Correlating Clay Mineralogy with Performance: Reducing Manufacturing Waste Through Improved Understanding

EPA Grant Number: R828737C009
Subproject: this is subproject number 009 , established and managed by the Center Director under grant R830420
(EPA does not fund or establish subprojects; EPA awards and manages the overall grant for this center).
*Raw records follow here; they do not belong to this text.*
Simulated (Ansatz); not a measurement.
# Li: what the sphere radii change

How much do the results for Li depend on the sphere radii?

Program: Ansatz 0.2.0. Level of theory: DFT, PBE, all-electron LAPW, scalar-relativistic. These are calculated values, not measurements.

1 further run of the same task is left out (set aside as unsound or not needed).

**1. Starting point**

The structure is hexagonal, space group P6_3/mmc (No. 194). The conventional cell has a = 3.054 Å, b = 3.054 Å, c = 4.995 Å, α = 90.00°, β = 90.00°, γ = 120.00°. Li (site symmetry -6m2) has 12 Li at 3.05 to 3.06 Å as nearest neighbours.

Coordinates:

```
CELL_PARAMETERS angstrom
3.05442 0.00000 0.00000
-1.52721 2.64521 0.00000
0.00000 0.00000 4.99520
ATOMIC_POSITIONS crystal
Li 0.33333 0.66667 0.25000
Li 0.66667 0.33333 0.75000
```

Center: Center for Environmental and Energy Research (CEER)
Center Director: Earl, David A.
Title: Correlating Clay Mineralogy with Performance: Reducing Manufacturing Waste Through Improved Understanding
Investigators: Carty, William , Hluchy, Michele M.
Institution: Alfred University
EPA Project Officer: Hahn, Intaek
Project Period: September 1, 2001 through August 31, 2003
RFA: Targeted Research Center (2000) Recipients Lists
Research Category: Targeted Research

Objective:

This project will systematically evaluate a series of commercial clays used as raw materials for manufacturing. We will use a variety of analytical techniques for characterizing the raw materials and behavior of the clays in aqueous suspensions, including x-ray diffraction, chemical analysis, zeta-potential measurements, differential thermal analysis, thermogravimetric analysis, and electron microscopy. The data that are generated will be used to develop a correlation between mineralogy and suspension behavior, thus providing the basis for improved efficiency in manufacturing processes that heavily rely on clays, such as traditional ceramics (i.e. dinnerware, high tension electrical insulators, etc.) and the production of coated paper. Our results will help manufacturers significantly reduce loss rates during manufacturing processes and reduce emissions of pollutants generated during the manufacturing process.

Approach:

The investigators have completed the literature review. They have completed a set of rheology experiments. Preliminary conclusions are that swellable smectite impurities have the greatest effect on the rheology of kaolin with the ability to increase the viscosity by several orders of magnitude. Illitic clays do not swell and have moderate surface areas, therefore, illites were found to play a negligible role in clay rheology. PAA dispersant has little impact on smectite rheology, however, it does cause a slight decrease in viscosity which is more dramatic for Veegum T than for Wyoming bentonite.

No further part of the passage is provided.